Ingest Processor is currently released as a preview only and is not officially supported. See Splunk General Terms for more information. For any questions on this preview, please reach out to ingestprocessor@splunk.com.
Filter and mask data using Ingest Processor
You can create a pipeline that filters and masks the incoming data so that only a desired subset of that data gets sent to a destination.
Creating a filtering and masking pipeline involves doing the following:
- Specifying the partition of the incoming data that the pipeline receives from and specifying a destination that the pipeline sends data to.
- Defining the filtering criteria by including a
where
command in the SPL2 statement of the pipeline. See where command overview in the SPL2 Search Reference for more information. - Specifying a regular expression that selects and masks data by including a rex command in the SPL2 statement of the pipeline. See the following pages for more information:
As a best practice for preventing unwanted data loss, make sure to always have a default destination for your Ingest Processor. Otherwise, all unprocessed data is dropped. See Partitions for more information on what qualifies as unprocessed data.
Prerequisites
Before starting to create a pipeline, confirm the following:
- If you want to partition your data by source type, the source type of the data that you want the pipeline to process is listed on the Source types page of your tenant. If your source type is not listed, then you must add that source type to your tenant and configure event breaking and merging definitions for it.
- The destination that you want the pipeline to send data to is listed on the Destinations page of your tenant. If your destination is not listed, then you must add that destination to your tenant.
Steps
Perform the following steps to create a pipeline that filters and masks data:
- Create a pipeline.
- Configure filtering and masking in your pipeline.
- Preview, save, and apply your pipeline.
Create a pipeline
Complete these steps to create a pipeline that receives data associated with a specific source type, optionally processes it, and sends that data to a destination.
- Navigate to the Pipelines page and then select Ingest Processor pipeline.
- On the Get started page, select Blank pipeline and then Next.
- On the Define your pipeline's partition page, do the following:
- Select how you want to partition your incoming data that you want to send to your pipeline. You can partition by source type, source, and host.

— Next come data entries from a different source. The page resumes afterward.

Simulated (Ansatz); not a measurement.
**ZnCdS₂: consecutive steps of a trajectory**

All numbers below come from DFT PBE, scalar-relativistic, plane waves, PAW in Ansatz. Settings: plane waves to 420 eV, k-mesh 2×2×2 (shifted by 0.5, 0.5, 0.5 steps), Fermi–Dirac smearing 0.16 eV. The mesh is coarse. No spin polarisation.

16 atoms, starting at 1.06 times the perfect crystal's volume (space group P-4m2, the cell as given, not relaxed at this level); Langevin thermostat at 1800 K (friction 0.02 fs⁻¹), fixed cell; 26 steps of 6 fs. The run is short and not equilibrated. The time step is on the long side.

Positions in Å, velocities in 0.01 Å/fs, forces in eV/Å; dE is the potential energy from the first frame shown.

- Enter the conditions for your partition, including the operator and the value. Your pipeline will receive and process the incoming data that meets these conditions.
- Select 'Next to confirm the pipeline partition.
- On the Add sample data page, do the following:
- Enter or upload sample data for generating previews that show how your pipeline processes data. The sample data must contain accurate examples of the values that you want to extract into fields.
For example, the following sample events represent purchases made at a store at a particular time:
E9FF471F36A91031FE5B6D6228674089, 72E0B04464AD6513F6A613AABB04E701, Credit Card, 7.7, 2023-01-13 04:41:00, 2023-01-13 04:45:00, -73.997292, 40.720982, 4532038713619608 A5D125F5550BE7822FC6EE156E37733A, 08DB3F9FCF01530D6F7E70EB88C3AE5B, Credit Card,14, 2023-01-13 04:37:00, 2023-01-13 04:47:00, -73.966843,40.756741, 4539385381557252 1E65B7E2D1297CF3B2CA87888C05FE43,F9ABCCCC4483152C248634ADE2435CF0, Game Card, 16.5, 2023-01-13 04:26:00, 2023-01-13 04:46:00, -73.956451, 40.771442
- Select Next to confirm the sample data that you want to use for your pipeline.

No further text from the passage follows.